Just as his years in hiding provided Rushdie with material for the eventual
Joseph Anton: A Memoir, the appalling turn in Wilde’s career provided the inspiration for his two most successful post-prison works: The Ballad of Reading Gaol and De Profundis. There’s no mistaking the fact that Wilde left prison a different man than the feted writer who had entered it. He had been dishonored and humiliated in the eyes of his countrymen, abandoned by his wife and children, and painfully severed from Lord Alfred Douglas, his young lover and companion. As author Nicholas Frankel explains, Constance Wilde’s refusal to reconcile with her estranged husband or to permit Oscar to see his sons was emotionally devastating. Yet the subject matter of his two post-prison works demonstrate what weighed most heavily on Wilde’s mind in his final years: the grueling and dehumanizing prison system (Reading Gaol); and his unshakable love for Douglas (De Profundis).
Frankel approaches his subject with a willingness to see Wilde as he truly was in those final years. He doesn’t whitewash the depths of Wilde’s anguish, particularly over being denied the right to reunite with his sons. But Frankel pieces his reexamination of this stage of Wilde’s life together largely with the man’s own letters (and those of his friends and contemporaries). As we are reminded, Wilde wrote in
An Ideal Husband: “Sooner or later, we all have to pay for what we do.” And, in fact, Wilde later acknowledged that he knew his liaisons with Douglas would lead down a tragic road (it was eventually Douglas’ incendiary father who prompted the trial against Wilde for “gross indecency”).
By picking up his subject after the most infamous event in Wilde’s life, Frankel is able to rebuild the narrative of Wilde’s post-prison life from the detritus of his public undoing. He faithfully documents the mercurial nature of Wilde’s post-release emotions, from his conflicting attitude toward Constance; to his unconcerned and inevitable decision to reunite with Douglas. What comes through clearly is Wilde’s unceasing determination to reach for the world he lost (either through Constance, Douglas, or literary inspiration), even if much of it remains always only out of reach. If Frankel sought to demonstrate that the post-prison Wilde was not some sorely broken man, forever debilitated, and slouching toward a premature and lonely death, he has succeeded masterfully.

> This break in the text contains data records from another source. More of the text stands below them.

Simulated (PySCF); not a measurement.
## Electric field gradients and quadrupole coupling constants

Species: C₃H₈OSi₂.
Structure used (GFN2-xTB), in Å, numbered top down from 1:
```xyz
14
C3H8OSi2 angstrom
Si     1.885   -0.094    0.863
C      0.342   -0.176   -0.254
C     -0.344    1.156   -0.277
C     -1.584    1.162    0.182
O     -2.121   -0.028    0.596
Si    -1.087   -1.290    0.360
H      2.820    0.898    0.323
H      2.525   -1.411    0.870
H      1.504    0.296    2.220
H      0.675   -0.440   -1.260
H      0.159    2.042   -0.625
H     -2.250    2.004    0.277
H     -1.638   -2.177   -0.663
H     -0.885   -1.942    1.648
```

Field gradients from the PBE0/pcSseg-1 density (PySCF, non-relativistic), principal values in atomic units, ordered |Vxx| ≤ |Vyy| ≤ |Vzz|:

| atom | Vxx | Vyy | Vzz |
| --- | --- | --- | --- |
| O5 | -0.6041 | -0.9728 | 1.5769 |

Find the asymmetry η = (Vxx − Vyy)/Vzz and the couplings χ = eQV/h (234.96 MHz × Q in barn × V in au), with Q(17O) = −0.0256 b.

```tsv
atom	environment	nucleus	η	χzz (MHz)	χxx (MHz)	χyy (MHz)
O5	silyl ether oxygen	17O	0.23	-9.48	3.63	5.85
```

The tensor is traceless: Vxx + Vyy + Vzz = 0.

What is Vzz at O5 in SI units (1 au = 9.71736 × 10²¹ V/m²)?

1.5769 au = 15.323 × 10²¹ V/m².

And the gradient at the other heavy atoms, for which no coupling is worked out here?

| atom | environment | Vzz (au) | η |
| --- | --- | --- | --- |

Wilde’s ill-advised attempt to reunite with Douglas, along with other events of his post-release life make clear that he remained, to some degree,
Unrepentant. It’s impossible to read a book like Oscar Wilde and not contemplate the power and abuse of a world so close to the dawn of sexual liberation. It’s equally impossible not to ponder what Wilde might have achieved had his life unfolded in the closing years of the 20th century, rather than the 19th. Wilde’s literary legacy has far outlived the ignominy in which it was wrapped when he died, yet it is his legacy as a victim of homophobia that deserves equal consideration. It was, after all, these acts for which Wilde remained Unrepentant after prison. As Frankel reminds us in the book’s Epilogue, when accused of engaging in “the Love that dare not speak its name” during his trial, Wilde spake its name. In his reply, Wilde elevated “sodomy” to something far more profound than his accusers were willing to challenge: “The world mocks at it and sometimes puts one on the pillory for it.”
Oscar Wilde was a magnificent artist, an inspiring figure, and a powerful voice for all those who followed unapologetically. Frankel explains exactly where the power resided in Wilde’s life: “If we are wrong to see Wilde as a martyr to Victorian morality, we are wrong too to see him as Alfred Douglas’s victim. To view Wilde this way is to rob him of all agency. He knew perfectly well what he was doing and risking in returning to Douglas.” After all, “Sooner or later, we all have to pay for what we do”, and we all owe Wilde respect for the price he was willing to pay.